I’m studiously avoiding reading the pundits this morning—trying to sort out my own impressions of last night’s debate between the salesman and the statesman. Because in the end, that is the choice it all seemed to boil down to. It was a reprise of the first two debates with one exception. In the opening segment Trump actually gave the impression he might attempt to more seriously answer the questions asked. But a short attention span and a thin skin soon got the better of him and he went back to who he is: a super salesman. He glowers, interrupts, interjects, calls Hillary names and blames her for every bad thing that happened over the past thirty years (“she is all talk, no action”), blithely ignoring the fact that she was never the one in charge.

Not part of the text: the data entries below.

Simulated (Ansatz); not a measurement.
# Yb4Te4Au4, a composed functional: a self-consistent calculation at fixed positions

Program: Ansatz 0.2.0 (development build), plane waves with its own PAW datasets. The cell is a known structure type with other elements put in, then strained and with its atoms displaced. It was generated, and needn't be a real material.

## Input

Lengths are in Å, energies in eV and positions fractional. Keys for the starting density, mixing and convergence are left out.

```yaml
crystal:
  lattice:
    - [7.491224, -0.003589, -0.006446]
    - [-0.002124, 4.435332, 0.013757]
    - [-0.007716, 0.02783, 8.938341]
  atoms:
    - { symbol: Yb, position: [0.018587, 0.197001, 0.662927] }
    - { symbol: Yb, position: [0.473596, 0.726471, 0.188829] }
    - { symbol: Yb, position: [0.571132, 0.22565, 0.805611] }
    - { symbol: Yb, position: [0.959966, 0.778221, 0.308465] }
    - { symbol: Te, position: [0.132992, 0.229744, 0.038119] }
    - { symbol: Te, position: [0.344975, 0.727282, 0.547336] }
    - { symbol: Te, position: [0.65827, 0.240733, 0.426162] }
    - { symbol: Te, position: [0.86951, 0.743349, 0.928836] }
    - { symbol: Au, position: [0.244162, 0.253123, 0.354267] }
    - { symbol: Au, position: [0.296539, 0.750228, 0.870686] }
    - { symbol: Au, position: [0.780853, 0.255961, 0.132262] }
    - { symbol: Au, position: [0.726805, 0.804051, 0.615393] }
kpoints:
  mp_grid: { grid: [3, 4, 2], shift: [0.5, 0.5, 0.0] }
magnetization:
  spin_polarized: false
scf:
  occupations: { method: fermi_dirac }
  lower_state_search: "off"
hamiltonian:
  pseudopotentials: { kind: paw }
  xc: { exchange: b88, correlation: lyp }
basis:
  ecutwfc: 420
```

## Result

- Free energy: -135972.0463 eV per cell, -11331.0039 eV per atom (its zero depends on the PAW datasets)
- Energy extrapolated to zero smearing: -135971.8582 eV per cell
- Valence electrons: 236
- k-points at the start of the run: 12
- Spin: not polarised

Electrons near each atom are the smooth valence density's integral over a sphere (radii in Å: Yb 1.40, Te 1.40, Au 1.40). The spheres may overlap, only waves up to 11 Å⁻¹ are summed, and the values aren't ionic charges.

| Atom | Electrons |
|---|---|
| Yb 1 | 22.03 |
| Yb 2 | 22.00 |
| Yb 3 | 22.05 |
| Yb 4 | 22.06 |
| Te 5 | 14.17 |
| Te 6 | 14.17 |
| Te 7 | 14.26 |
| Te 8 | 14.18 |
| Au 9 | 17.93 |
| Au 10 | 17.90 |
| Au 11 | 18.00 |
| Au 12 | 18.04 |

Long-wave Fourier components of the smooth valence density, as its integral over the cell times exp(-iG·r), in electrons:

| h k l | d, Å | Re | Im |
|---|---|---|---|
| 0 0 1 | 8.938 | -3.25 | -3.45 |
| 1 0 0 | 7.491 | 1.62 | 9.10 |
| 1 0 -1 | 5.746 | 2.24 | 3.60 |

The big surprise (or maybe not, depending on how you view Trump) was that he refused twice to say that he would abide by the results of the election, Pence be damned. He clung to his “rigged election” theme and generally acted like a petulant schoolyard bully who might for once be held accountable for his words and deeds. Another, less surprising, is that he made it clearer that his Supreme Court justices would leave implementing Roe v. Wade to the states , overturning it de facto rather than de jure.
Otherwise, the charges both made didn’t stray far from their usual talking points. Hillary communicated her positions well in an attempt to keep the focus on facts and substance. Trump spoke in his usual bombast: everything is a ‘disaster,’ our leaders are ‘stupid,’ essentially everyone in the world is playing America for chumps thanks to Hillary, Obama and the ‘hacks’ who negotiate our trade deals, so we need Trump to drive those hard bargains and, well, make us great. As always, there was no indication of how the policies he says he has in his kit bag that would achieve this, and he ducked when asked to respond to studies that show that his numbers don’t add up and would blow a $20 trillion hole in the budget.
Hillary “won” this debate, for what it’s worth. My beef was that she kept too much to her talking points and didn’t point out, e.g., Trump’s ignorance about the origins of ISIS and the way forward in Syria or knock down his ridiculous claim that there were 100 million fraudulent votes out there. She handled the issue of the national debt well, debunking the hoary Republican notion that cutting taxes for the rich would grow the economy, but not correcting Trump when he cut GDP growth by more than half (it’s about 2.5%, not 1%). Trump called her a liar and a ‘nasty woman,’ and Hillary got in a few good licks herself, calling him Putin’s ‘puppet.’
Their respective positions on everything from foreign policy to border security to the economy to the Supreme Court are by now well known, and by the time those 90 minutes elapsed both candidates had underscored those positions. Trump is fighting to keep his supporters loyal and hoping to discourage Sanders Democrats and maybe some undecideds (if there are any left) from going to the polls; Hillary clearly aiming beyond her base to corral the independents, and especially women, and get them out to vote for her. Of course, voting is already underway in a number of states, so I think the best they can do is nibble at the margins. The die is cast – where the hell is the Rubicon?